A disciplinary board for the Episcopal Church is maintaining restrictions on the bishop of its Los Angeles diocese while he appeals sanctions stemming from his attempted sale of the shuttered St. James the Great church property in Newport Beach.

The Disciplinary Board of Bishops ordered that Bishop J. Jon Bruno refrain from ministry and exercising any authority over property or affairs within the church while he appeals the finding of a hearing panel that he had engaged in misconduct when he tried to sell the St. James site at 3209 Via Lido in 2015. That planned sale to would-be townhouse developer Legacy Partners fell through.

On Aug. 1, the Most Rev. Michael Curry, presiding bishop of the Episcopal Church in the United States, removed Bruno from any jurisdiction over St. James and transferred pastoral and property oversight to Bishop John Taylor, who has been named Bruno’s successor upon Bruno’s planned retirement at the end of the year.

The board’s restrictions will be effective Jan. 1 through the length of the appeal.

The hearing panel’s August ruling recommended a three-year suspension from ministry for Bruno, plus halting his renewed efforts to sell the St. James property. It also recommended unlocking the building so the congregation could resume worship in its longtime home.

However, the diocese announced in August that it planned to proceed with selling the church property for an undisclosed sum to Newport Beach-based developer Burnham Ward Properties, citing a legal obligation created by Bruno.

The Disciplinary Board of Bishops “finds it appropriate under the circumstances to restrict (Bruno’s) ministry,” the board’s president, the Right Rev. Catherine Waynick, wrote in an order this month.

Save St. James the Great, a group that formed after Bruno closed the church in 2015, said it supports the decision.

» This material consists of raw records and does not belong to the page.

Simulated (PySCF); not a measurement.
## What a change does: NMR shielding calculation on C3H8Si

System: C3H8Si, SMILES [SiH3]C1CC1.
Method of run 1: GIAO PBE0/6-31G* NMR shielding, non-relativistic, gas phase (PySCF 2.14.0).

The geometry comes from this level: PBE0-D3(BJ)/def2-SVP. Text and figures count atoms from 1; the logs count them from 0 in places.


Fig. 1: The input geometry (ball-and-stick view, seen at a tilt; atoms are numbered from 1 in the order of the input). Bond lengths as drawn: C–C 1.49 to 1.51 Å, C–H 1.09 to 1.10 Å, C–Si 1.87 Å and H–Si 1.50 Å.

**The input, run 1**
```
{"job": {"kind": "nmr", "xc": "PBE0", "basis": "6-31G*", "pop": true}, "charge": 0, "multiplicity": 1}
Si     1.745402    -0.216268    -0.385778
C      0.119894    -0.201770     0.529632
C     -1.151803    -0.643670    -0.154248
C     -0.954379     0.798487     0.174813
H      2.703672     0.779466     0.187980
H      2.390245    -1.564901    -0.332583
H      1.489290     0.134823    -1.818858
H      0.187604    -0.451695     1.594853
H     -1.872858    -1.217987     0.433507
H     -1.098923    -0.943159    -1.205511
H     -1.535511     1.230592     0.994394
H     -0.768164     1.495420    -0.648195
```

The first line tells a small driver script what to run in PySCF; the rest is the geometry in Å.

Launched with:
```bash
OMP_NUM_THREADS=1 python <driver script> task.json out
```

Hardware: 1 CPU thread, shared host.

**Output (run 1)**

“While we did not request this action, we believe it is necessary to the integrity of the (Episcopal) church’s disciplinary process and, indeed, the integrity of the church as a whole,” the group said in a statement. “We are glad to see that the disciplinary board properly takes Bishop Bruno’s misconduct more seriously than does the leadership of the Los Angeles diocese.”

The St. James congregation currently worships at the Newport Beach Civic Center.